Job Control and Scheduling

Foreground vs background jobs, fg/bg/jobs, nohup, Ctrl+Z, cron and crontab format, and when to use systemd timers.

5 min read

Why This Matters

Every developer eventually needs to run a long-running process in the background, schedule a recurring task, or figure out why a cron job is silently failing. Job control lets you manage processes from an interactive shell. Cron is the backbone of automated task scheduling on Linux. Understanding both prevents you from blindly running & and losing track of processes, and from spending hours debugging cron jobs that fail only in the scheduled environment.

Foreground vs Background

By default, when you run a command in the shell, it runs in the foreground -- the shell waits for it to complete and you cannot type another command. The command is connected to your terminal's stdin, stdout, and stderr.

Running a command with & puts it in the background -- the shell returns the prompt immediately while the command continues running as a background job.

sleep 100 &          # start in background; shell prints [1] 12345 (job number, PID)

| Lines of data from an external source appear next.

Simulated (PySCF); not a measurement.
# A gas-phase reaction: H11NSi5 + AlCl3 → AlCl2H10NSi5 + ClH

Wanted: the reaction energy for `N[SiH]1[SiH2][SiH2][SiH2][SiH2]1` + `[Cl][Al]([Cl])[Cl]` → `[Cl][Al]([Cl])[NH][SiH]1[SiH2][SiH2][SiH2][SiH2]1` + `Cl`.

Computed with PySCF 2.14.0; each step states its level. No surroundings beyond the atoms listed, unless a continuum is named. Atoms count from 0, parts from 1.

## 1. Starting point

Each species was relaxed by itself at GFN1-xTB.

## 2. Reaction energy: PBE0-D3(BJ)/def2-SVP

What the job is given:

Background jobs still have their stdout and stderr connected to your terminal (unless redirected). Output appears interleaved with your prompt -- redirect it to avoid the mess:

long-running-command > output.log 2>&1 &

Job Control Commands

The shell tracks background jobs with job numbers (separate from PIDs).

jobs             # list all background jobs for this shell session
fg               # bring the most recent background job to the foreground
fg %2            # bring job number 2 to the foreground
bg               # resume the most recent stopped job in the background
bg %2            # resume job 2 in the background
kill %2          # kill job 2 by job number (shell expands to its PID)

Ctrl+Z sends SIGTSTP to the foreground process, suspending it (state T -- stopped). The shell takes back the prompt and shows the job number. From there, use fg to resume in the foreground or bg to resume in the background.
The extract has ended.